I am taking a course that includes learning how to read XML files into R. I'm trying to read this XML document into an R object:
https://d396qusza40orc.cloudfront.net/getdata%2Fdata%2Frestaurants.xml
When I follow instructions I'm given, it creates an R object, but when I try to index it, it shows the whole document instead of a list of the names of the levels below the root node. When I try to index it further, R Studio (Posit) cloud crashes. I am extremely new to R and XML, so I have no clue what's wrong.
This is what the XML file looks like:
I did the following:
library(XML)
fileUrl<-"http://d396qusza40orc.cloudfront.net/getdata%2Fdata%2Frestaurants.xml"
doc<-xmlTreeParse(fileUrl, useInternal = TRUE)
rootNode<-xmlRoot(doc)
xmlName(rootNode)
(Notice I took out the "s" from https. I don't know why, but it doesn't work when you have the s in.)
It returned "response" as expected.
Then I did:
names(rootNode)
And all that returned was
row
"row"
So I tried to index it to the 1st level, hoping it would give me the first chunk (ie row_ID = "1"):
rootNode[[1]]
and it gave me literally the entire document.

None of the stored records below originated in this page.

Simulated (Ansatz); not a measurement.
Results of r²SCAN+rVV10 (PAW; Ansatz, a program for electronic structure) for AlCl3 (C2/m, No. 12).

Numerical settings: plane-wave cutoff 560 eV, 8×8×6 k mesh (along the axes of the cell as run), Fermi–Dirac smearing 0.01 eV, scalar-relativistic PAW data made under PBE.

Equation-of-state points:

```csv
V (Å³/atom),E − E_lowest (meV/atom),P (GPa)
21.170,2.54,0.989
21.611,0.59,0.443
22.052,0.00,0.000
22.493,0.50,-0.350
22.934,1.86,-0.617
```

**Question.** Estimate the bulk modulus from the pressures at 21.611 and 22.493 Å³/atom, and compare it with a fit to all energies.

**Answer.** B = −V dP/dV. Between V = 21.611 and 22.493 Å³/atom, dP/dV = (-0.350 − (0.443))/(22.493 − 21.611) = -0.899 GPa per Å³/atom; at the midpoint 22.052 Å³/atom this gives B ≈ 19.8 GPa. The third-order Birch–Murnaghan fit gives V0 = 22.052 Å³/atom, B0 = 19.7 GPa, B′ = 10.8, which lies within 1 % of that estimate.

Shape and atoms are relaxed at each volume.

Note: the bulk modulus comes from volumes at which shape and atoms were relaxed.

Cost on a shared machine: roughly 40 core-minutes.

But (DO NOT TRY THIS), then I tried:
rootNode[[1]][[1]]
I was hoping it was going to give me the first, individual section, ie:
<row _id="1" _uuid="93CACF6F-C8C2-4B87-95A8-8177806D5A6F" _position="1" _address="http://data.baltimorecity.gov/resource/k5ry-ef3g/1">
<name>410</name>
<zipcode>21206</zipcode>
<neighborhood>Frankford</neighborhood>
<councildistrict>2</councildistrict>
<policedistrict>NORTHEASTERN</policedistrict>
<location_1 human_address="{"address":"4509 BELAIR ROAD","city":"Baltimore","state":"MD","zip":""}" needs_recoding="true"/>
</row>
But it crashed the project on R Studio cloud, and it still won't open to this day.
Before I delete the project, I need to understand what I did wrong, and how I can index the tree parsed document to give me individual sections like the one I pasted above.